Musical Cues: The music for the Matt Smith era continues to impress with a lovely Southern American twang to some of the series themes and some touching chorals during the Doctor’s funeral.

The Shallow Bit: Needless to say Rory and River as the Nixon’s aide and secretary both look gorgeous in their unusually formal clothes.

Result: An expensive attention grabbing two parter with a wealth of beautifully realised and memorable scenes. However it is far from perfect and The Impossible Astronaut is unhappily one of the most awkwardly paced and frustratingly plotted Doctor Who episodes of all time that holds its audience at a distance by trying to be too clever for its own good despite the astonishing sequence of the Doctor’s death. Regardless of strong performances and witty lines by the end of the first episode I was distinctly unengaged simply because the plot progression was so haphazard and frustrating. It almost feels like Steven Moffat is trying a little too hard to live up to his own reputation of being a clever sod. Day of the Moon is far more attractively written with less emphasis on continuing plot threads and more interested in having an identity of its own. Amy’s visit to the orphanage is the first truly scary set piece of the era and I love pretty much everything about the insanely creepy Silence creatures. Everything builds to an exciting and (here’s that word again) clever conclusion but one that leaves more questions lingering than delivers answers. This is a deeply flawed two parter but has too many fantastic scenes to deny it some praise and for all it's narrative problems it does manage to grab your interest and hurl you into the new season with some confidence. River is still welcome, Amy seems so much more likeable, Arthur Darvill is finally given material that shows what Rory is made of and holding it all together is Matt Smith’s phenomenal performance as the Doctor. The Impossible Astronaut earns a 6 and Day of the Moon a 8 so overall this schizoid stunner gets: 7/10


Richard S. said...

Well, it does answer the matter of Neil Armstrong's words...

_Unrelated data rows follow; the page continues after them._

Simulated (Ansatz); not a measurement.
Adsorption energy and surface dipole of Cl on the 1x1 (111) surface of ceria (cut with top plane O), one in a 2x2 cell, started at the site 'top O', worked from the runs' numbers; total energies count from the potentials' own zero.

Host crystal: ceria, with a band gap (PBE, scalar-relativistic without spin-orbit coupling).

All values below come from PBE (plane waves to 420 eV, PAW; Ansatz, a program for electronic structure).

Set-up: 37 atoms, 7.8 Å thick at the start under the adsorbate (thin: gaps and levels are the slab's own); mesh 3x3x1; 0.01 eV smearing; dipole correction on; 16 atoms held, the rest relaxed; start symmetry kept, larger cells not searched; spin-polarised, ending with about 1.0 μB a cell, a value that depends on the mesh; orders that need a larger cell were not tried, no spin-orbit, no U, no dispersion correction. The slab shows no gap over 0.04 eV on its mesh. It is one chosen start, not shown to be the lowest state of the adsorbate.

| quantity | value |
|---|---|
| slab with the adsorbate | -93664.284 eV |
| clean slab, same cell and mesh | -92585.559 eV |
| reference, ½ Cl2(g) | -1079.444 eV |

"That's one small step for KILL US ON SIGHT man..."

David Pirtle said...

I liked the second episode much less than the first one. The whole pretending to hunt down and murder the companions and imprison the Doctor was just padded, fake drama with zero point or payoff, unless you count the existence of the 'dwarf star cell,' which could have been introduced with far less nonsense. After all, the president's working with them.